But it was Wagner – a powerhouse in his own right – carrying those concerns forward as the political director and secretary for the Muhlenberg College Democrats and as a veteran of various campaigns, including serving as an intern for now Senator-elect John Fetterman.
For Wagner, the tension brewing in the country “was brewing before Donald Trump was elected,” but the catalyst to get involved in politics on a much deeper level started with the Jan. 6, 2021, attack on the U.S. Capitol.
“I did an unpaid internship with the Boston mayoral race back in 2021, when then-Mayor Marty Walsh was nominated for Secretary of Labor and there was a gap to fill the seat. So I decided to jump in, and I wanted to just see what it was like. This is after January 6, and I was really just horrified about what I saw. So I thought to myself, ‘I need to do something.’ And I guess that's where my instincts at the time led me,” Wagner said.
By the time he returned to Muhlenberg, Wagner was already looking into local candidates and researching campaigns. More importantly, he was thinking about those who were doing things differently to reach a generation that thinks about things in a different way.

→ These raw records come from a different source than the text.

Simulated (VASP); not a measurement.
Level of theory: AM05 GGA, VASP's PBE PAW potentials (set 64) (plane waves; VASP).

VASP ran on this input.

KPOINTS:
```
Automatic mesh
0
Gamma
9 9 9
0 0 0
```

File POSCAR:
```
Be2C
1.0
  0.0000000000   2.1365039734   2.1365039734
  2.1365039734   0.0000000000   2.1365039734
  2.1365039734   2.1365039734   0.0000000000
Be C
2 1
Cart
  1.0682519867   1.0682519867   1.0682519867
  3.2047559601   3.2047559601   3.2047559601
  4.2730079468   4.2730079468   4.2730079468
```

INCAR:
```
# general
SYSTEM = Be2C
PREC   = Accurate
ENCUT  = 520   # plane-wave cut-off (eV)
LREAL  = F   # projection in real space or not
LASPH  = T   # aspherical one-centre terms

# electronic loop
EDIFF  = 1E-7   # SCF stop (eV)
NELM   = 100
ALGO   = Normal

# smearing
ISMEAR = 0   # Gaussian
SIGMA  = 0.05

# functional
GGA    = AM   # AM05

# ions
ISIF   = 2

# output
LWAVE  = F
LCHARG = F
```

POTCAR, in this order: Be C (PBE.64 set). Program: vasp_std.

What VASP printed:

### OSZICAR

“We registered people by doing dorm storming, which is just canvassing but in the dorms,” Wagner said. “We did tabling (additional in-person voter registration) and we talked to our friends… and we're a smaller campus, so everyone kind of knows each other. So it was easier to have those conversations where you were asking your friends ‘Did you vote?’ or ‘Have you registered?’ and then asking them to ask their friends.”
It made the push to the finish line on Election Day one of nervous anticipation.
“That passion and drive was there, and I feel really good about it,” Wagner said. “I know that a lot of my friends feel really good and we all feel proud that we did something. I remember even before the 2020 election, people really wanted to do something with their vote and they really wanted to be a part of something bigger and wanted to feel like their voice mattered.”
"I remember even before the 2020 election, people really wanted to do something with their vote and they really wanted to be a part of something bigger and wanted to feel like their voice mattered.”Muhlenberg College senior Alex Wagner
Reaching young voters where they are
Victor Shi, the director of strategy for Voters of Tomorrow, an advocacy group for Gen Z, cautioned that preliminary data on young voter turnout is not yet final. But he said it certainly made a difference in several key races as Democrats held the Senate and stopped what many political observers predicted would be a Republican red wave.
But the focus now is moving forward on outreach to a generation both increasingly engaged but also disillusioned about the divisiveness of politics, he said.
“I think engaging more young voters is two-pronged,” Shi said in a series of messages Friday. “1. Spending time where we are (online, college campuses) and 2. Democrats investing in registering us to vote and mobilizing us every day of every year, not just a couple weeks before Election Day.”
As Wagner looks to what’s next, it’s a strategy he’s keen to carry forward.
“The politicians who really go out of their way to interact with the youth vote have found a lot of success locally,” he said. “So I know that a lot of people, myself included, have thought about like, ‘Why not?’ What’s stopping me or any one of my friends or people from my generation? There's nothing stopping us from just saying, ‘I'm gonna run for something. I'm going to, and I want to go out there and make a change.”
That change might also come sooner rather than later.
“I’m graduating in December and I’m already trying to figure out what’s going on," Wagner said. "I do want to make a change in my community, and I believe that Pennsylvania right now is the way that I can have the most impact. Whether that's working for a candidate’s office, working for a current congressperson, senator or governor by being in their administration, or even running for myself…I think it's all in the cards.”